There's nothing that gets me worked up more than lazy sports writing. These days, the internet makes pesky things like "fact-checking" so easy that they can be done simultaneously with writing. Unfortunately, that's not always how things work. In his latest piece for ESPN the Magazine, Rick Reilly (with his, as he put it, "ridonkulous" ESPN salary), gives us this paragraph in regards to this umpire beaning incident.
It happened on May 31 in the Georgia high school Class AAA championship game. Stephens County was losing to Cartersville 9-1 early, partly because nine straight SCHS batters had struck out. The last ring-up so hacked off superstar shortstop Ethan Martin-who had just been drafted 15th overall by the Dodgers-that he threw his helmet in protest. But that figured. Martin and his brother, Cody, who was pitching, reportedly had been complaining about balls and strikes the entire game.
The emphasis is mine, because the draft was on June 5th, meaning it's quite literally impossible for Martin to have "just been drafted" because the game was six days before the draft. Now, I get that this seems like a small thing to be whining over. It's an easily glossed over nit that an editor should've caught and we should move on with our lives ... right?

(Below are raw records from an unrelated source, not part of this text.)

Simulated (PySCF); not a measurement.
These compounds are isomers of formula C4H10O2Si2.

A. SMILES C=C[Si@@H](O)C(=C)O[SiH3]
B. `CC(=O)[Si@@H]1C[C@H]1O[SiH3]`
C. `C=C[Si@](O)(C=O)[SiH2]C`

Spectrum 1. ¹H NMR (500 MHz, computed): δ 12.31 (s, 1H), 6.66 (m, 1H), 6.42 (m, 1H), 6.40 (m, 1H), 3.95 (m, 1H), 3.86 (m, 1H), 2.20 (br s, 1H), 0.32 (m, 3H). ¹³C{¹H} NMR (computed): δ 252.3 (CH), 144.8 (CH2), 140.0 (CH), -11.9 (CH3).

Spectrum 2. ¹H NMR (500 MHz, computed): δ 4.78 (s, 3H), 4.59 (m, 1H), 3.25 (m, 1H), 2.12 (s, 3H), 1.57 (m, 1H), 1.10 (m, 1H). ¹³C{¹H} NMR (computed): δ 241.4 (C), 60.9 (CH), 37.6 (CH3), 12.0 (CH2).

I'll be honest. This entire column bugs me. The internet covered that video to death when it came out at the beginning of June and now, he's writing a whole column about it two weeks later, manufacturing outrage and wishing actual harm on stupid high school kids. Who wasn't an idiot in high school? I was. The school already paid a fine and I'm sure their coach and probably even the school disciplined them. Now they need the Rick Reilly fist of social justice thrust down upon them?

What we've got here, even if we toss aside the lazy fact-checking that could be blamed on an editor, is a two-week old story filled with scathing criticism of teenagers, all done because most people Reilly's age will read that column and nod their heads in agreement. I mean, it's one thing to mail a column in, but it's another to declare to anyone that reads it, "Sorry guys! This one's in the mail! Maybe next week will be better!" This is what ESPN's playing $3 million+ a year for?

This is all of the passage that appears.